Submit to this Journal Review for this Journal Propose a Special Issue

Article Menu

Share Help Cite Discuss in SciProfiles

Open AccessArticle

Peer-Review Record

gbt-HIPS: Explaining the Classifications of Gradient Boosted Tree Ensembles

Appl. Sci. 2021, 11(6), 2511; https://doi.org/10.3390/app11062511

by Julian Hatwell^*

, Mohamed Medhat Gaber and R. Muhammad Atif Azad

Reviewer 1: Anonymous

Reviewer 2: Anonymous

Appl. Sci. 2021, 11(6), 2511; https://doi.org/10.3390/app11062511

Submission received: 30 January 2021 / Revised: 2 March 2021 / Accepted: 6 March 2021 / Published: 11 March 2021

(This article belongs to the Special Issue Explainable Artificial Intelligence (XAI))

Round 1

Reviewer 1 Report

The manuscript titled "gbt-HIPS: Explaining the Classifications of Gradient Boosted Tree Ensembles" presents the idea of extracting a classification rule to explain Gradient Boosted Tree models. The text is interesting, the method has been walidated on several benchmark datasets.

The most important issue is the length of the article (37 pages). It is too long and many pages can be deleted without losing readability.
In my opinion, this text could be reduced to 10-12 pages. The article after a short introduction could start from point 5, where the new method is introduced.

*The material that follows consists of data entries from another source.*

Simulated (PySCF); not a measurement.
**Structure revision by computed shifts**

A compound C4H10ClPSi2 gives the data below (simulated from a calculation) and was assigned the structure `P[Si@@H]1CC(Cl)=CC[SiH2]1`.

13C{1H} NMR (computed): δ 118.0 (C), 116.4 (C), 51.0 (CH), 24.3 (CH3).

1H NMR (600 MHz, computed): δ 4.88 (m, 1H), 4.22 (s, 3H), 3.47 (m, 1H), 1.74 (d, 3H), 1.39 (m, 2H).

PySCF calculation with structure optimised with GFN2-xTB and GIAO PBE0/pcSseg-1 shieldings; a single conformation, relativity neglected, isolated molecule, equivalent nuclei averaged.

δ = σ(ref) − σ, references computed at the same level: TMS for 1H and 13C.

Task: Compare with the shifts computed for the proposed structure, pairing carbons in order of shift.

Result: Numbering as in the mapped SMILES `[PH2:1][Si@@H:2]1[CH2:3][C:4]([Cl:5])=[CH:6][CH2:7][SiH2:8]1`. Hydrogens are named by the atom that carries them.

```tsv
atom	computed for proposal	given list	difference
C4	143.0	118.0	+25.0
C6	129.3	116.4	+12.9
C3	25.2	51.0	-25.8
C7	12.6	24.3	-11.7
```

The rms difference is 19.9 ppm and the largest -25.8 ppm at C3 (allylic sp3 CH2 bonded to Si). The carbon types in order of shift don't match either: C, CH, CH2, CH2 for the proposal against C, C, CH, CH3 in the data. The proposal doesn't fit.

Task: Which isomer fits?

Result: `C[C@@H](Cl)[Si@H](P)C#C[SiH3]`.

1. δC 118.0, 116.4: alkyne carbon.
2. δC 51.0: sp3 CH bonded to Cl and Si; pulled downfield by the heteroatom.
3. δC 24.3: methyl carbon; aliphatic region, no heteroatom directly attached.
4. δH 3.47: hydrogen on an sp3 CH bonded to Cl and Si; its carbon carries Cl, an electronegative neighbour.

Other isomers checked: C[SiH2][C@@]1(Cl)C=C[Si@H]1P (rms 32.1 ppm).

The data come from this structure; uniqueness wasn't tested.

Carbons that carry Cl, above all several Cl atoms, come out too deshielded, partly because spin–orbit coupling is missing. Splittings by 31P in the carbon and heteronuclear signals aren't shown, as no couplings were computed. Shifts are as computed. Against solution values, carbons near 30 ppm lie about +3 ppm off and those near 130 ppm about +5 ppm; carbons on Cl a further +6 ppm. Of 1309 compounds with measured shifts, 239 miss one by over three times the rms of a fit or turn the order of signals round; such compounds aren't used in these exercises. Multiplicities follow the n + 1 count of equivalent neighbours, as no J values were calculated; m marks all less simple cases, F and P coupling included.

Section 1 and Section 2, pages 2-7, cover issues related to explaining the machine learning model. This may be a majority part of separate review article.
This article should be focused of proposed new method.

Section 3 provides well-known metrics definitions (eg, precision, page 7-8) with minor modifications, such as "Lower Reliability" (page 9). It is nothing new. It could be removed.

Section 4 depicts Gradient Boosted Tree models, this algorithm is well known, pages 9-11 could be removed.

Section 6 (numerical experiments) provides a long introduction in which well-known validation methods (e.g., K-fold cross-validation, leave-one-out validation)
are described in detail. Page 17 can be reduced to a few lines.
The results are presented on multiple pages (pages 17-35), the same results are presented multiple times.
In my opinion, the most important results should be included in the manuscript, the rest should be available as support material.

Please remove repetitions:

1. The same results are presented two or three times (images, tabular data, sometimes box plots). Please move some of the results to support material.
2. The same ideas are presented many times. For example, problems with using only precision and coverage are mentioned in the introduction (few times), description of the method (section 5.4), description of the experiment (section 6.1 and again section 6.5).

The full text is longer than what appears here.